Large Indian Qur'an with Vincent van Gogh provenance

[Qur'an]. The Holy Quran from the library of Vincent van Gogh.

[India, ca. 1750].

4to (170 x 240 x 85 mm). 650 ff. Written space ca. 85 x 165 mm. Text in black naskh with rubrication in red, surah headings partly in ornamental kufi, framed within triple red and black borders. Verses marked with red roundels, Sajawandi pause symbols in red, and marginal indicators likewise in red.18th century red morocco with fore-edge flap, elaborately gilt-tooled with floral designs.

 28,000.00

From the library of Vincent van Gogh, with his bookplate by Marius Bauer mounted inside the front cover, this complete Qur'an is preserved in an illuminated Indian red morocco binding richly gilt with an all-over floral scroll and a fore-edge flap, a presentation typical of high-quality South Asian Qurans.

The manuscript integrates occasional Persian marginal notes recording counts and reading markers, including verse tallies and pauses, aligned with the Arabic text. An early trade note in 1939 tentatively proposed a Maldives connection on stylistic grounds; however, the burnished Indian paper, the red and black ruling, the mixture of naskh with kufic-style headings, and above all the elaborate gilt binding are consistent with Indian production. The textual tradition follows Hafs an-Asim with the Kufan verse count, and the manuscript concludes with the South Asian dua khatm al-Quran, the devotional close characteristic of the Indian recitational milieu.

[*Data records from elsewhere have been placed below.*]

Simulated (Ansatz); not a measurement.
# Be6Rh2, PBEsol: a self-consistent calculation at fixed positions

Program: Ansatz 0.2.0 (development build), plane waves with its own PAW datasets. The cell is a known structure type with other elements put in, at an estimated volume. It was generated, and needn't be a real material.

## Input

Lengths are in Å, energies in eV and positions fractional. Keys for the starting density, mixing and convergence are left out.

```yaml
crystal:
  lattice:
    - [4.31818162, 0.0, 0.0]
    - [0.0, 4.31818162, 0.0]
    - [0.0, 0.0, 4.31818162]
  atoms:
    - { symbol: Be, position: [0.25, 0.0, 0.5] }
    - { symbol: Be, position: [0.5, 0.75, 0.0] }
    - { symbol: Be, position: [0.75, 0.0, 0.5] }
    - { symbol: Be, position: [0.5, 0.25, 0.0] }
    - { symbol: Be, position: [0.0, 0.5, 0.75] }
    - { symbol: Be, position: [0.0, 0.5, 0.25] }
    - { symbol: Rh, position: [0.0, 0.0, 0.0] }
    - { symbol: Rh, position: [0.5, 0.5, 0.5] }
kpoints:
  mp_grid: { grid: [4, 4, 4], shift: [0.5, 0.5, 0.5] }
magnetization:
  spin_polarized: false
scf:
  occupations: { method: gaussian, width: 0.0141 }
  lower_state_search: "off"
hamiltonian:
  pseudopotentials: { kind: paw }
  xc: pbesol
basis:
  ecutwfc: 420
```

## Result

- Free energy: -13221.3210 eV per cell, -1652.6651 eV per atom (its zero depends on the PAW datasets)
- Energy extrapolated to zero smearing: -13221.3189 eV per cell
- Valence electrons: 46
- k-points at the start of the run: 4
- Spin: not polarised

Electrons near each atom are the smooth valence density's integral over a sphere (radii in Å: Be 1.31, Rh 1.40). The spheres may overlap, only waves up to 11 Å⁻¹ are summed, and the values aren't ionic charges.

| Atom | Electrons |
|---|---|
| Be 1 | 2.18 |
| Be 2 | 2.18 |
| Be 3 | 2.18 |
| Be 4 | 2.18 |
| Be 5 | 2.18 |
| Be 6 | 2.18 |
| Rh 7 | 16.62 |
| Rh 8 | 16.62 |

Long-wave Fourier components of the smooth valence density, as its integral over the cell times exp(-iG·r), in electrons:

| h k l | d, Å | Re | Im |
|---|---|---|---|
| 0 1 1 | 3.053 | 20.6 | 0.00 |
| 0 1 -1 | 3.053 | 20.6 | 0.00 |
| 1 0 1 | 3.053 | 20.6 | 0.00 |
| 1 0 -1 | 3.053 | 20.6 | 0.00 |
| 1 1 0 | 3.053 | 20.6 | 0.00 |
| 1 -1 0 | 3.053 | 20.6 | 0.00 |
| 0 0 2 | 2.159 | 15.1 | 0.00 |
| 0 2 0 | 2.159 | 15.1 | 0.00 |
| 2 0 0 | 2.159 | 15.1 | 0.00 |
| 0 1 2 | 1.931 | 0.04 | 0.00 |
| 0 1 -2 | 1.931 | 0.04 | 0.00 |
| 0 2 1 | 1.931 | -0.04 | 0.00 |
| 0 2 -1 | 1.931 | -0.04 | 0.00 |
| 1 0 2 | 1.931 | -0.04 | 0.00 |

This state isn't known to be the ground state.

Traced from its South Asian context into Amsterdam, where it entered the European market from Van Gogh’s library in 1918 and later passed through Maggs Bros in 1939 and 1940, the volume offers a concrete link between Indian craftsmanship, Persian scholarly notation, and European collecting, uniting script, binding, and provenance into a coherent object history.

Provenance

Vincent van Gogh (1866-1911), Amsterdam art dealer and bibliophile, cousin of the painter; with his etched ex-libris by Marius Bauer (1867-1932). Sold at the dispersal of his private library, Amsterdam, 15-16 January 1918, lot 12. Subsequently Maggs Bros., London (catalogued 1939 and 1940). Later private collection.

Condition

Very well preserved, crisp and clean overall; occasional light browning and foxing; a few minor marginal smudges; binding sound with only light wear to extremities. In excellent condition.